With a wife, child, two cats and a career as a Franklin High School English teacher, Lodi author Bill Howard James takes time out from his daily life to write novels. “Parnucklian for Chocolate” is the coming of age tale of Josiah, a 16-year-old boy who is told a tale about his father — who is unable to be active in his life due to his career — and how he finds out the truth.

Can you tell me a little about the book?

Josiah, the protagonist, is almost 16. He grew up being told by his mother that his dad is a very high-ranking official on the planet Parnuckle. This was created for the less-than-special circumstances about his actual origins, a fraternity party hook up. Josiah grows up believing in the story. He only eats chocolate because, according to his mother, that is what Parnucklians eat.

Around middle school, the story falls apart. His mother has been making pop references taken from movies and the mythology breaks down. The rebellion leads to him going to a psychiatric facility. We meet him after he came out of a group home after figuring out the tale about his father is not true. He returns home to his mother, who is engaged to a man who has a daughter whom Josiah falls for.
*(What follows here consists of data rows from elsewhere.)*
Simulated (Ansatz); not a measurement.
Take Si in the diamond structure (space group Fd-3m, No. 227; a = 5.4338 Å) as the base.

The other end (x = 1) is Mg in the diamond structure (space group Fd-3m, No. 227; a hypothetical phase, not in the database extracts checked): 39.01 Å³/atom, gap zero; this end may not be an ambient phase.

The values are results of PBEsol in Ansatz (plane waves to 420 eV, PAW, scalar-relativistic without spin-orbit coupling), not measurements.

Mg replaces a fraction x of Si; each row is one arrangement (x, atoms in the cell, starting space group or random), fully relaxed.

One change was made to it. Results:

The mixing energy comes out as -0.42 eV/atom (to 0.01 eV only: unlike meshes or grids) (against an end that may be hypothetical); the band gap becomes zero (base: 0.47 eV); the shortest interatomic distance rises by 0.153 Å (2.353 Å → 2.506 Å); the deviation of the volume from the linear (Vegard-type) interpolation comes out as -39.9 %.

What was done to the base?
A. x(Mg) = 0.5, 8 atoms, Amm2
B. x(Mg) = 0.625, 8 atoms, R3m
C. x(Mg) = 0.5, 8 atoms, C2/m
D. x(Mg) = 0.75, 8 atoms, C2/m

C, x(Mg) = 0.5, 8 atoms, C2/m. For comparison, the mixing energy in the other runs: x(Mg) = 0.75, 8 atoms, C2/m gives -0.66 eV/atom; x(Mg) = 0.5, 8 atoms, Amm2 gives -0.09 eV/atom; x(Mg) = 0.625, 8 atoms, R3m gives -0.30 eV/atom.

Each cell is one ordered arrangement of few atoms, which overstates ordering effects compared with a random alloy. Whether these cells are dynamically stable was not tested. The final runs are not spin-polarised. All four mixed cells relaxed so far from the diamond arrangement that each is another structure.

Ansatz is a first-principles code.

What inspired you to write about aliens?

It is not about aliens. There are no aliens in the novel. (It is about) the feeling of alienation that his mother covers with an elaborate tale.

How do you go about writing?

I started a few years ago while sitting in a credential class, and I was bored. I wrote a sentence and built the story on it, under the pretense that I took copious notes. Over the next couple of classes I had about 20 pages. I had to submit work for my Master of Fine Arts program, and this is what I did. This became my thesis.

What is the hardest thing about writing a book?

The hardest thing is to write about myself. I have a blog that serves as a provider of self-guilt, for lack of updating. The hardest thing for me is to be explicitly true. There are some truths in the story but they are allegorical.

What is the main inspiration for your works?

The story is more about the style than the content. I was inspired by the styles of novelists George Saunders and Kurt Vonnegut.

How long have you lived in Lodi?

I grew up in the Lodi and Galt area. I have lived in Lodi for five years now. I attended St. Anne’s School then went to St. Mary’s High School.

What do you like to in and around Lodi?

In Lodi, I like to walk Downtown and at the nature trail at Lodi Lake.

Can you tell me about your family?

My wife, Elizabeth, and I have a 6-month-old son named Thomas. Since he has added to our family, we no longer go to the movies and are in bed by 7:45 p.m.

Who is Rooster?

Rooster is my male Maine coon cat that is 20 pounds.

I have another cat, who is a female calico cat named Mike Tyson, because she used to bite but does not anymore.

Why did you leave rodeo?

I competed in rodeo starting in high school continuing throughout the rest of my education. I was then part of the amateur rodeo and part of the Pro Rodeo Cowboys Association. Rodeo was fun to do and a hobby; however, I am no longer active in rodeo, because I have been busy with the book. I still attend the rodeos in the area, and participate in local jackpots.

Where are you teaching?

I am currently in my fifth year at Franklin High School in Stockton as an English teacher. I did teach one year Lincoln High School in Stockton.

Why did you go into teaching?

I started teaching in my mid-to late 20s as a means to pay the bills, but it was an eventual goal. Teaching English is something I wanted to do. I really love it at end of day, despite of the bureaucracy, paperwork and grading. I get to talk about my passion for books and writing. The same elements have helped me teach and write.

Do you hope your students will read your work?

It is not something I talk to them about. The book is something outside of teaching. I keep the book separate from my school life. The book was recommended for young adults, but there is some adult themes within it. If a student is inspired by the book, that is fantastic.